GUANABACOA STRUGGLES

That overweening oversight on the warriors’ part – not taking Cubans into account as fervently as they do Cuban exiles – is a big reason their Cuba policy, original and sequel, hasn't effected regime reform even as the island flirts with bankruptcy. But it’s why, in the long run, engagement has a shot.

To better understand that, I’d recommend the warriors read Anthony DePalma’s insightful and moving new book, “The Cubans: Ordinary Lives in Extraordinary Times” – a portrait not of Miami’s denizens but of Guanabacoa’s.

Guanabacoa is a historic Cuban town across the harbor from Havana. In it DePalma, a former New York Times correspondent, profiles folks whose long marriage to the revolution is estranged if not in bitter divorce proceedings. But they’re helpless to alter Cuba’s bleak, repressive situation, let alone rise up against it – as the warriors keep believing ever-tighter pressure on the regime will inevitably impel them to do.

Their quotidian struggles range from the irksome (keeping birthday cakes from getting destroyed on buses because there are no cardboard bakery boxes) to the gruesome (a loyal revolutionary houses her dementia-ravaged father in a closet because public elder care has collapsed). DePalma reminds us these Cubans are far too preoccupied with finding ways around the island’s economic disaster to tear down their own Iron Curtain.

“That resourcefulness became one of their greatest strengths but also their most paralyzing weakness,” DePalma writes, “because adapting to hardship kept them from demanding change and addressing the underlying problems of Cuba’s reality.”

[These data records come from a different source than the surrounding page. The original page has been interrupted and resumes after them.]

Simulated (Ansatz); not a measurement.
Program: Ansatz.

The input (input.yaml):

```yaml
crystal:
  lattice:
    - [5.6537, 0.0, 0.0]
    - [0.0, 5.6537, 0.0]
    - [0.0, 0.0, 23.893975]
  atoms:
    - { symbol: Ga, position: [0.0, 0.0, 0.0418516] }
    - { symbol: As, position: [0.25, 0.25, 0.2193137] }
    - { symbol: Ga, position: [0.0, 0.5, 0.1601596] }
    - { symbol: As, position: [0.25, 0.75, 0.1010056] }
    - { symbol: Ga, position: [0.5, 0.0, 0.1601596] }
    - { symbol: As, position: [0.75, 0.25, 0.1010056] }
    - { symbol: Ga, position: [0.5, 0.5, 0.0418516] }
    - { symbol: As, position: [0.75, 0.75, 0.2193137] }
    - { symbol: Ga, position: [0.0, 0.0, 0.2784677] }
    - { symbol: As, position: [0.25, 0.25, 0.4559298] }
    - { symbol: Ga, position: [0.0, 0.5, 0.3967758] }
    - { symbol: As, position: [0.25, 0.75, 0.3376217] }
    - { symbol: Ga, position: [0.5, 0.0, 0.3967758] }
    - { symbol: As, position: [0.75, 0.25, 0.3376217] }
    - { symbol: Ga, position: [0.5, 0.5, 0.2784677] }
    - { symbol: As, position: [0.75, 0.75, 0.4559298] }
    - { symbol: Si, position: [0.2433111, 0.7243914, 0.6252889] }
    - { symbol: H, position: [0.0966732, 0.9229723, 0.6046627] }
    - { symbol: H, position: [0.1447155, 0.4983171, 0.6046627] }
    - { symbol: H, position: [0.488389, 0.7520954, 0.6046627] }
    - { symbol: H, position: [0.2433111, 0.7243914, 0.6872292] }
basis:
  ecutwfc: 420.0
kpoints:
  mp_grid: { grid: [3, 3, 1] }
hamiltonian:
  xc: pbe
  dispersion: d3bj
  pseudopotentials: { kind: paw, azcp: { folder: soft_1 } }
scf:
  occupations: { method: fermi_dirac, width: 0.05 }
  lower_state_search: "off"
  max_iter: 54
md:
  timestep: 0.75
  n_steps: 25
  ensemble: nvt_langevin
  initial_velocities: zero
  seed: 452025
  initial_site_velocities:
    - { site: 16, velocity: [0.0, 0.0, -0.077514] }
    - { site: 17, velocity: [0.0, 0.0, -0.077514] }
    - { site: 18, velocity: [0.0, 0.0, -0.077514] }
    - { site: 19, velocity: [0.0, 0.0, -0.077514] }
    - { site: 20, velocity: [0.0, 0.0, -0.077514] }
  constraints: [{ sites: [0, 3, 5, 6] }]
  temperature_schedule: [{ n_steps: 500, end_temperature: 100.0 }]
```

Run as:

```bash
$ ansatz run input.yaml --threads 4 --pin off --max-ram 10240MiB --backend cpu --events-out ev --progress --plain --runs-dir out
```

Engaging them – especially the U.S. visitor engagement that buoys their independent private businesses and affords them personal contact with Americans’ democratic ideals – holds more potential for undermining the regime than isolating them does, especially after the regime’s old guard is gone.

That doesn’t mean it’ll free us of Cuba’s commie claptrap in one year or even three. But ask yourselves, cold warriors: do you really want to risk it hanging around for another half century?